The Preta — the “hungry ghosts” — are the tormented spirits of one of the six realms of Buddhist rebirth: beings consumed by an insatiable hunger and thirst they can never satisfy, the karmic fruit of greed and miserliness in former lives. They are among the most pitiable beings in the Buddhist cosmos, and their suffering is a profound teaching on the consequences of craving.
The Realm of the Hungry Ghosts
In Buddhist cosmology, beings are reborn through six realms according to their karma: the realms of gods, demigods (asuras), humans, animals, hungry ghosts, and hell-beings. The preta-loka, the realm of the hungry ghosts, is one of the lower, suffering destinies — the rebirth that awaits those whose lives were ruled by greed, avarice, gluttony, and the grasping refusal to give. As pretas, such beings are condemned to experience the very nature of craving as endless, unsatisfiable torment.
The Insatiable Hunger
The preta is the embodiment of frustrated craving. The classic image is unforgettable and grotesque: a being with an enormous, swollen, empty belly and a tiny, needle-thin throat and pinhole mouth — so that it is wracked by ravenous hunger and thirst, yet can never take in more than the smallest morsel, never enough to satisfy or even ease its agony. Food and drink turn to fire, filth, or pus as they approach its lips; the rivers dry up before it; whatever it seeks to consume is denied or transformed into torment. The preta suffers the perfect torture of desire that can never, ever be fulfilled.

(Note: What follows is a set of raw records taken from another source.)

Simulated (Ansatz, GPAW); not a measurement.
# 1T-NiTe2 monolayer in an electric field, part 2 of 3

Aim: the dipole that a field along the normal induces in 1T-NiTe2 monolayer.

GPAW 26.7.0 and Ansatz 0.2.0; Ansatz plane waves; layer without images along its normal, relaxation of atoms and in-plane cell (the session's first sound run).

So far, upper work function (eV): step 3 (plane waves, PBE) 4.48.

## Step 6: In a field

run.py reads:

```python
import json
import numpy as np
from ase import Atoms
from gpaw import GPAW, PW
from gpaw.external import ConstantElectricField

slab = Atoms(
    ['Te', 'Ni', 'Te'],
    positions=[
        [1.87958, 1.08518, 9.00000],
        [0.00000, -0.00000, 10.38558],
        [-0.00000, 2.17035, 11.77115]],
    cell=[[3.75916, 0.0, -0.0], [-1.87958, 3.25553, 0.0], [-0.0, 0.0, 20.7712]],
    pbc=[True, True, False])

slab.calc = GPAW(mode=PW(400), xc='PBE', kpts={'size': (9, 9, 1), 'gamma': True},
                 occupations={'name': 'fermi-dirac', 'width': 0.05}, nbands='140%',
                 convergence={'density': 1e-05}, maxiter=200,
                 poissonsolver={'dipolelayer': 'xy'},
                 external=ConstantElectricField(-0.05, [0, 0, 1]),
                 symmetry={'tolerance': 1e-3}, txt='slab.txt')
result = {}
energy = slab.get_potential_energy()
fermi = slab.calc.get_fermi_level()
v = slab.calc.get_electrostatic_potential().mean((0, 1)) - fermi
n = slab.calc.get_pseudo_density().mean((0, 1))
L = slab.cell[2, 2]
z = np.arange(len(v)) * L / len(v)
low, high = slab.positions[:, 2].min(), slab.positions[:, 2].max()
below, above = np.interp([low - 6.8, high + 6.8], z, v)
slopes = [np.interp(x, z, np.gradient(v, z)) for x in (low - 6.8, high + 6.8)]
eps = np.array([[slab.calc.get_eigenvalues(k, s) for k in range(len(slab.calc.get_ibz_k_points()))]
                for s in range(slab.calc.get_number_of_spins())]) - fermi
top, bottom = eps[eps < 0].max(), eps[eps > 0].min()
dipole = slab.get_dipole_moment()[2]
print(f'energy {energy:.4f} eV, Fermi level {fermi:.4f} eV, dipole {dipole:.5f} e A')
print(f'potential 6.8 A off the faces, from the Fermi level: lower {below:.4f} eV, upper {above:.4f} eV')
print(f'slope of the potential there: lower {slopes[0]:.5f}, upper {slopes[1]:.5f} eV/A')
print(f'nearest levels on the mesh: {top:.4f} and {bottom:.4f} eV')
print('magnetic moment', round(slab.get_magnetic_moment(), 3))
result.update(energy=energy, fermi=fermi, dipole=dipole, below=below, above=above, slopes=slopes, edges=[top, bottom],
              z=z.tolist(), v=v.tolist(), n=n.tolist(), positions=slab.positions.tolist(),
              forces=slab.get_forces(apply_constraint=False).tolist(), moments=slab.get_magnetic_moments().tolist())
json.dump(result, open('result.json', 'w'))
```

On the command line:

Compassion and the Feeding of the Ghosts
The pretas are objects of great compassion in Buddhism, and the relief of their suffering is a major theme of practice. The festival of the hungry ghosts (the Ullambana or Ghost Festival, the Obon of Japan) is dedicated to feeding and releasing them through offerings and merit; the story of the monk Maudgalyayana, who sought to save his mother reborn as a preta, is its origin. Rituals offer food and merit to ease the ghosts’ torment and help them toward a better rebirth. The preta thus teaches both the karmic consequence of greed and the call to generosity and compassion. In the Preta, Buddhism gave form to craving itself made flesh — the hungry ghosts with their swollen bellies and needle throats, suffering the endless torment of desire that can never be satisfied, a fearful teaching on greed and a call to the compassion that would feed even the ghosts.